A pair of education advocates urged President Obama to prioritize the distribution of funds from the recently created Community College and Career Training Grant program to those institutions that radically remodel their certificate and degree programs to emphasize speedy graduation and job placement.
Jamie P. Merisotis, president of the Lumina Foundation for Education, and Stan Jones, president of Complete College America, made the pitch Friday during a discussion moderated by The Washington Monthly to James Kvaal, who will take over as deputy under secretary of education next month. Many community colleges, they argued, cannot get displaced workers a credential and back into the workforce fast enough.
“Many of these programs, quite bluntly, simply take too long to finish – particularly for families already under financial pressure,” Merisotis said. “Time is a major factor for many of these individuals – adults and traditional-age students. It forces them back into, if they can find them, low-wage, low-skills jobs that simply intensify the need for more and often costly education down the road.”

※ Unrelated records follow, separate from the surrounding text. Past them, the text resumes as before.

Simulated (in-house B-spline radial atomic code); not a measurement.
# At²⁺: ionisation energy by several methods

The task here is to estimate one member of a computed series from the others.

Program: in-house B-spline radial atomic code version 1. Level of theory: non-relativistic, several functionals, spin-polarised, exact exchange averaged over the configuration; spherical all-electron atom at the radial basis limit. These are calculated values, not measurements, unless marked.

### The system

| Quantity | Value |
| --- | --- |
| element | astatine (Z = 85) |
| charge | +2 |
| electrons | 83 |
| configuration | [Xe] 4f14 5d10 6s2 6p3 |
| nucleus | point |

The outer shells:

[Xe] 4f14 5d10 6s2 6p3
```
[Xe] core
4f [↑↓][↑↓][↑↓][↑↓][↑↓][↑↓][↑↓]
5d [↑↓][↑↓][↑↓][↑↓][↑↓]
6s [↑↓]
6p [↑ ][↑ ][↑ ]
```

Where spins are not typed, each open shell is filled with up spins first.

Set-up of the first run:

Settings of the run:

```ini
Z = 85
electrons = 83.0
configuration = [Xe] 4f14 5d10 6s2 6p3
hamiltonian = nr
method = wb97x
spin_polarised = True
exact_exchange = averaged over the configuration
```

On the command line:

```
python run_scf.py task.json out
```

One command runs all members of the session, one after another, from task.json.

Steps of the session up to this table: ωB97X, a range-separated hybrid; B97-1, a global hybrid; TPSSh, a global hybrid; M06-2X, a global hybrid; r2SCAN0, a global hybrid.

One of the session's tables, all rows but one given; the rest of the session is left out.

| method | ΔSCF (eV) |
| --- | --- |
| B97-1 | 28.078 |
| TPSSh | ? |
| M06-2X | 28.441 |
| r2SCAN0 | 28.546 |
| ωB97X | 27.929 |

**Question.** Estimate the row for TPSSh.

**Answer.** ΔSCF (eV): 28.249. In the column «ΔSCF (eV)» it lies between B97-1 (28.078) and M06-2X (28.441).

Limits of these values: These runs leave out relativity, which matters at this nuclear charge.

While Merisotis and Jones did not set a time limit, they generally praised as models programs that take a year, maximum, to finish – quite a contrast from the two-year norm for many associate degrees – assuming students enroll full time. Though community colleges offer low-cost programs, they do not, Merisotis argued, offer students the “quicker-to-graduation curricula and job-placement” of the best for-profit institutions. But Merisotis does not think the answer to what he suggested was community colleges’ inefficiency is found in brand-new institutional design. If anything, the model Merisotis believes community colleges around the country should emulate is a rather old idea – that of a traditional vocational school.